Beirut's racecourse, which hosted monarchs and movie stars in its chic heyday and survived Lebanon's civil war, is struggling to secure its future after years of slow decline.
The Hippodrome marked its centenary last year. But it has an aging clientele, must fend of private developers, and has lost revenue to illegal gambling.
Now it is seeking a younger crowd and new investment from city authorities.
Its director general Nabil Nasrallah was on a recent day studying the draft of an advertisement for family-friendly night races, a move he hopes will bring in more youthful punters.
"Would it be better to use the phrase 'back a winner' or 'guess a winner'?" he wondered.
He proposes using what is rare patch of green in Beirut's center as a park on days when there is no racing, and hopes to restore the racecourse to its past glories with development projects.
The city authorities, which own it, have not yet put in the money, he said.
On white plastic chairs in the concrete stands, amid the chatter of conversation and the gurgle of water pipes, most men watching the horses one recent Sunday were middle-aged or older.
Many had patronized the Hippodrome since its 1960s heyday, when the city painted itself as the Paris of the Middle East and races drew a glittering high-society crowd.

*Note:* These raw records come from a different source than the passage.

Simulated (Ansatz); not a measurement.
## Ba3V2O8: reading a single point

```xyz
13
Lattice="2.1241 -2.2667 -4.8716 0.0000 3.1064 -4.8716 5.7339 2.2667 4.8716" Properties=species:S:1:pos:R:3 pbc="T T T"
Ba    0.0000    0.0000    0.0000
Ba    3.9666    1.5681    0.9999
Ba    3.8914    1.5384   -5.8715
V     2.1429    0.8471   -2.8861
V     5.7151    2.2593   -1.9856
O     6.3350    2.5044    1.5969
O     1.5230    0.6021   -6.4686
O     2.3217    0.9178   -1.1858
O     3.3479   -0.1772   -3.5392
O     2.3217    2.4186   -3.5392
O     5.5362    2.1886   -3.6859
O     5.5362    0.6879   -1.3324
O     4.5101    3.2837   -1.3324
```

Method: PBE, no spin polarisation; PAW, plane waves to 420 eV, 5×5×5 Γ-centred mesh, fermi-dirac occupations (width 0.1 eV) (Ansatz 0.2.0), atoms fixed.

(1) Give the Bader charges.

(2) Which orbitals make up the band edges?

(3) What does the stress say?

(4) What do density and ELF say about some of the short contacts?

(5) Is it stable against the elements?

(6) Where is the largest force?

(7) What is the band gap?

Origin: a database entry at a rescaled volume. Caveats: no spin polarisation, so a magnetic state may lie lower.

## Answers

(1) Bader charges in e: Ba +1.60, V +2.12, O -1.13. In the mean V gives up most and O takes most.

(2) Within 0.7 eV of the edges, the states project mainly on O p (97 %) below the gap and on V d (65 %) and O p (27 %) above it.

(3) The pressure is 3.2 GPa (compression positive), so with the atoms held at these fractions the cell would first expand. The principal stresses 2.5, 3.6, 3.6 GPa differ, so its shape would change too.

"All the presidents of republics and officials visiting from abroad used to come here, like the Shah of Iran, (Saudi) King Abdulziz and the king of Greece. It was one of the most prestigious and beautiful places in Beirut," Nasrallah said.
Back then the original elegant grandstand was filled with spectators and 15 horses ran each race, instead of five now.
The grandstand was smashed in the fighting when Israel occupied Beirut in 1982.
The Hippodrome was for years on the "Green Line", the front between Lebanon's warring factions in the 1970-1995 civil war, and nearby city buildings still bear the marks of bullets and shrapnel on their ripped facades.
"We had more than 10,000 people coming from east and west, from the different sides, for race meetings," said Nasrallah of races during the war. Unlike other crossing points on the frontline, the racecourse was not a target for snipers.
But the Gulf sheikhs who used to race their thoroughbreds here now have racecourses in their own countries, although Islamic law bars the gambling that attracts many punters in Beirut.
SYRIAN JOCKEY
Elias Yousef, a dandified 76-year-old barber sporting a scarlet handkerchief in the breast pocket of his white linen jacket, said he bets up to 100,000 Lebanese pounds ($67) a week.
"It's my sickness," he said.
Nasrallah said that illegal gambling had reduced the volume of bets placed with official bookies at the racecourse.
In the VIP suite in the stand, five men sat around a table overlooking the course, filling ashtrays, emptying coffee cups and waving white betting slips.
They cheered raucously, ribbing a retired judge who had backed a horse that was disqualified for an infraction after romping home in first place.
A bell rang and spectators walked over to the white fences of an exercise yard to cast expert eyes over the horses before they ran the next race.
There was a murmur of excitement and everybody rushed towards the stand, craning their necks for the start of the race.
"Come on! Come on!" the crowd shouted in Arabic and French. All eyes were fixed on the red dust of the track as the horses thundered past.
The winning jockey was a Syrian, a tiny man in orange and black colors, sweat and red dust staining his face. He came to race in Lebanon after the war in Syria began, he said.
After the race, he and the other jockeys gathered in the weighing room, taking turns to sit in the harness of a wrought-iron scale while a man slowly added weights until it tilted.
Outside, Jamil Helo, aged 85, sat waiting for the last race. He has come to the races in Beirut since 1965.
"Sometimes I win a little, sometimes I lose a lot," he said. "It's in my blood."